Design, bids soughtThe Douglas County Board on Thursday decided it would move ahead with design and bidding to finish building out the Government Center to provide space for two state agencies.
By: Shelley Nelson, Superior Telegram
The Douglas County Board on Thursday decided it would move ahead with design and bidding to finish building out the Government Center to provide space for two state agencies.
The board went into closed session to discuss the nature of the county’s negotiations with the state before voting to move ahead with plans to move the state’s probation and parole, and public defender’s offices in Superior into space once designated for a third courtroom.
The decision came after the Department of Corrections’ probation and parole division approached the county about leasing the unfinished space in the second floor of the jail.
“We’re not happy with the services we receive,” Jared Hoy, parole field supervisor, said concerning space currently leased in downtown Superior.

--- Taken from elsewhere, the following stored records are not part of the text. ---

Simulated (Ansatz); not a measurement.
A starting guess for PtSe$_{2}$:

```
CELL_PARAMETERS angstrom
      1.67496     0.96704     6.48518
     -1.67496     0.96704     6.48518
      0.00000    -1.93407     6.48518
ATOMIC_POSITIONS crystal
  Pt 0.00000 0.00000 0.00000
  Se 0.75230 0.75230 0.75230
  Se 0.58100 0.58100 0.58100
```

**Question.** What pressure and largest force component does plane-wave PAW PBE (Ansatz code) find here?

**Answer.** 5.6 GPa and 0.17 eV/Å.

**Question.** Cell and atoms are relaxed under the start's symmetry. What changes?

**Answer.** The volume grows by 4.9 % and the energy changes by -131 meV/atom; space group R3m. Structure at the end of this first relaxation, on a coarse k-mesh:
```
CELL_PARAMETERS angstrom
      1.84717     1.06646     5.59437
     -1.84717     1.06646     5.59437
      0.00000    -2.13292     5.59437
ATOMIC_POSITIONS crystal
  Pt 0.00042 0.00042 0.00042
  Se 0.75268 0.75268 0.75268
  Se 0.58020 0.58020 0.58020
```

From a practical standpoint, he said, being located in the Government Center would offer the agency a number of efficiencies including reducing the number of trips agents have to make from the downtown location to the courthouse and improving agent and public safety by having law enforcement personnel readily available if a client becomes violent. Hoy estimates 95 percent of the work conducted by the agency is done in the courthouse.
The cost of finishing the space in the Government Center is expected to cost about $500,000 paid over the next 10 years.
According to County Administrator Steve Koszarek, the state would agree to a 10-year lease. Probation and parole previously leased space in the courthouse and relocated offsite when the county remodeled the courthouse, leaving the agency without space, he said.
Tim Sauter, who owns the building with Blair Mahan where probation and parole is currently located, said they had been told it would take an act of the Legislature to get a 10-year lease with a state agency.
Mahan said if they had known the current lease would only last five years, they would have never redeveloped the space the agency utilizes now above Superior Stove Works. The two spent a “substantial sum” to remodel the space to accommodate growth if the agency needed it.
Currently, Mahan and Sauter have 5,800 square feet available for the agency to use after other tenants vacated the building’s second floor.
The county is planning to seek design and bids to finish the entire 7,800 square feet of unfinished space, which would include about 5,000 square feet for probation and parole, 1,400 square feet for the public defenders offices and 1,400 square feet for meeting and jury selection space. They’ll also seek a breakout to determine what individual components of the project would cost, giving supervisors the option of only finishing the space for the state agencies.
The nature of the county’s negotiations with the state remains unknown to the public, but Supervisor Tom Stewart said it sounded like it was in the county’s best interest to move ahead with the project.